I saw what appeared to be a whole pig with the head still attached, the body tied neatly in a roll with crispy looking skin.
The crunch of the skin mixed with succulent moist meat was heaven.
The seasonings create the perfect balance of salty and sweet. This was an experience of flavors I revisited over and over again at the markets of Italy. I was in Torino at a Slow Food event and every morning I made this my breakfast. I returned to the same vendor for a slice of porchetta served with greens. I could never get enough of the cooked greens – I always asked for more. By the third day the Italian woman serving my breakfast recognized me and would have my plate with the pork and extra greens already dished up for me as I stepped up to her counter.
The porchetta with the head is called Roman Porchetta. Porchetta, an obvious derivative of the word porco, “pork”, is nothing more than what it seems: a roasted pork cooked on a spit for hours at times to create this delicious, moist and flavorful treat available almost everywhere in Italy. Pigs are roasted in the open air at street fairs, or in the ancient wood stoves. The center of the pig is deboned and dressed with abundance of rosemary, fennel and garlic, rubbed with the mixture, and then tightly rolled.
Porchetta is the quintessential Italian street food as it is impossible to find in a restaurant. Last April I was in Tavarnelle Val di Pesa, a small village between Sienna and Florence, and found a porchetta merchant. I immediately asked if he could teach me the art of porchetta. My dear friend Vanessa, who knows him as the porchetta caterer, made an appointment to visit him on a day that he was making it. He and his wife are the town caterers and do everything out of their basement kitchen which is 12′ x 16′ and has a ceiling hung with cured meats all carefully labeled and dated. It is there that I learned his art and techniques.
I especially loved his oven, which was located on the side of the road, about 3 kilometers from his kitchen.
The townspeople leave their wood scraps and boxes piled up alongside the oven. The methods and way of life are all reminiscent of a previous time and place.
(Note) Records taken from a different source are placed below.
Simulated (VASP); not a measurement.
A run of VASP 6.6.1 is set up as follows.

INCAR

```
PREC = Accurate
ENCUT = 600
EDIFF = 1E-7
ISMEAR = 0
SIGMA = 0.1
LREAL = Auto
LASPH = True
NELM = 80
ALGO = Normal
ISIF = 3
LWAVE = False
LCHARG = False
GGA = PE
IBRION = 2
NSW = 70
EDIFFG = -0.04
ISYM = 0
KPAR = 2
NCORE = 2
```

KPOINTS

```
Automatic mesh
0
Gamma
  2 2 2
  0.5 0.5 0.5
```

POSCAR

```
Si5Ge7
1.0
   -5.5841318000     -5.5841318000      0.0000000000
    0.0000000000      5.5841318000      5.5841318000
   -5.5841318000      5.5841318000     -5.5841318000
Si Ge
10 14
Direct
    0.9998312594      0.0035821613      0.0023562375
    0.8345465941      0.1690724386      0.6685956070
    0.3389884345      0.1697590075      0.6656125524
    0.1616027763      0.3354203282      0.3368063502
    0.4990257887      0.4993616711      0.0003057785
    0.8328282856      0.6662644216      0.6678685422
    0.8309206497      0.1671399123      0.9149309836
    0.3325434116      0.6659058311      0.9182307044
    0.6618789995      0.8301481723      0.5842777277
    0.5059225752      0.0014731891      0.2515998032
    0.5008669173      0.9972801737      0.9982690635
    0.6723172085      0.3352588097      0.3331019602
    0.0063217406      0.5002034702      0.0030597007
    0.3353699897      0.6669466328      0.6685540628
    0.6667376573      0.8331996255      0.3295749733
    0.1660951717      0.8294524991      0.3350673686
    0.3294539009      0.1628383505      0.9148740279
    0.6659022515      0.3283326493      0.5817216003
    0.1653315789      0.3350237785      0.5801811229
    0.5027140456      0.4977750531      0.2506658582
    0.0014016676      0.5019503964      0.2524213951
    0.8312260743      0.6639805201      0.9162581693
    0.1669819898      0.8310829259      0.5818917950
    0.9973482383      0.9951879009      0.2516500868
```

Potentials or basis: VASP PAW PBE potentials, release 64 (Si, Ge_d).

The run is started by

<<This is the way it is done in the villages of Tuscany: the meat is prepared, placed into the back of the car, and taken done the road to the oven. Our local board of health would wouldn’t consider such an idea as “safe” transport.
Today, in my kitchen, we are preparing our own porchetta from a pig raised by a farmer we know in Western Massachusetts. The pig is a large black breed and it had a very good life, raised on a farm with about 60 other pigs. The pig lived well, running around soaking up the sunshine, rooting around in a fenced in pasture, the way all animals that are raised for meat should be raised.
All this for a perfect Italian feast not unlike they have been doing in Italy for centuries.